A century of Chevvy

A century of Chevrolet – The early years   

On November 8 1911, Louis-Joseph Chevrolet co-founded the Chevrolet Motor Car Company with William C Durant – who had lost control of General Motors the previous year – and investors Dr Edwin R Campbell (Durant’s son-in-law) and William Little (manufacturer of the Little automobile).

It may come as a surprise to many people that the man behind the name Chevrolet – a name that is now as synonymous with America as blueberry pie – was actually born in Switzerland and was of French descent. From 1895 to 1899 he worked as a mechanic before moving on briefly to Paris then Montreal, Canada until finally, in 1901, settling in New York, USA, initially working for an engineering company before securing a job with the Brooklyn operation of the French car manufacturer De Dion-Bouton.
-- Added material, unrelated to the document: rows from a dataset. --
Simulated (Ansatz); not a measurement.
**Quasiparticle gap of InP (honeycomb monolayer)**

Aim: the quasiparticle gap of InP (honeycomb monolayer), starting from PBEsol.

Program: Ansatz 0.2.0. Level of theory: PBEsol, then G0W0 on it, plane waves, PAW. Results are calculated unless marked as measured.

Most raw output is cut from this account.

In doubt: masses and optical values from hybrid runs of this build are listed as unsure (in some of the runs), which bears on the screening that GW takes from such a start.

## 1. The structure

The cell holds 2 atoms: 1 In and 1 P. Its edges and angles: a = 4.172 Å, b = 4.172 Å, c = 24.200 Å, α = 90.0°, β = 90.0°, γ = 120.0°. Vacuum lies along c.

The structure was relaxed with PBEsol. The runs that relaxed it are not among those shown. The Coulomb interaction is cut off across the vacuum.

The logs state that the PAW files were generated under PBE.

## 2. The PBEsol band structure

In 1905 Louis was hired by Fiat as a racing driver before he joined a company in Philadelphia developing a radical (for the time) front-wheel drive racing car. He went on to race Buicks, in doing so forming a strong relationship with Durant, the founder of General Motors.

Louis learnt car design whilst working for Buick and despite the lack of a formal education, by 1909 was experimenting with his own overhead-valve six-cylinder engine with financial assistance from Durant. By March 1911, Louis was building the first prototype Chevrolet in his machine shop situated at 701 Grand River Avenue, Detroit and three months later a factory was leased at 1145 West Grand Boulevard.

The first production year, 1912, saw a total of 2 999 Classic Six touring cars being built. In June 1913, Chevrolet and the Durant-owned Little Motor Car Company were merged to form the Chevrolet Motor Company of Michigan, with production moving to two plants in Flint. Such was initial demand, in the same year a third assembly plant was established in New York.

Two other significant events took place in 1913. After a dispute with Durant over design, Louis left the company bearing his name – and the bowtie emblem was introduced. Two stories exist on how the badge was derived: one claimed it came from a Parisian hotel wallpaper pattern seen by Durant, the other says it was based on a logo for Coalettes, a pure carbon fuel substitute for coal.

In 1915 yet another factory was leased for vehicle assembly, and the Chevrolet Motor Company of Canada was incorporated and a manufacturing facility established. Electric lights became standard on all models.

In 1916, the Chevrolet 490 Roadster and Tourer were introduced with a price of $490. The company then established America’s first West Coast assembly plant in Oakland, California and the following year the Chevrolet Motor Company of Texas was incorporated, based in Fort Worth. Then the Toledo Chevrolet Motor Company was set up to build transmissions while a plant in Michigan was bought to manufacture small parts and the Mason V8 engine.

The first ‘closed top’ Chevrolet was produced in 1917 and the success of the 490 pushed unit sales past 100 000. But a major change in Chevrolet’s history was about to take place. Durant merged his Mason Motor Company with Chevrolet then, after six years away, regained control of General Motors and, unsurprisingly perhaps, on May 2, 1918, Chevrolet joined the GM Corporation.

Smart bowties – Chevy fans name their favourites
Ed Welburn, global vice president of design at General Motors, stepped into the shoes of his “absolute heroes”, GM designers Harley Earl and Bill Mitchell, back in September 2003, but despite the awe-inspiring responsibility of following those who have become legends, he admits that “I’m having more fun now than at any other time during my career at GM”. He lists the following five Chevrolets amongst his all-time greats:

1912 Classic Six. “This was the first Chevrolet, so it’s very significant. Louis Chevrolet used all his experience and background to create it and make history.”
1936 Suburban. “Arguably it was the first Sport-Utility Vehicle (SUV) and it was the first in a line of what is now the longest continuous name to be used on a car.”
1948 Pick-up. “Small commercial trucks and vans are as big a part of the Chevrolet story as its cars. And the 1948 range was one of the most significant: it was clean, basic and affordable.”
1955 Bel Air. “Exhilarating performance and a flamboyant, confident and colourful style were what made the 1955 Bel Airs – coupés, convertibles and station wagons – stand out from the crowd.”
1963 Corvette Sting Ray. “”What an amazing car. Exhilarating, both in how it looked and how it drove I’ve lectured on it many times. Every Corvette since has been influenced by it.”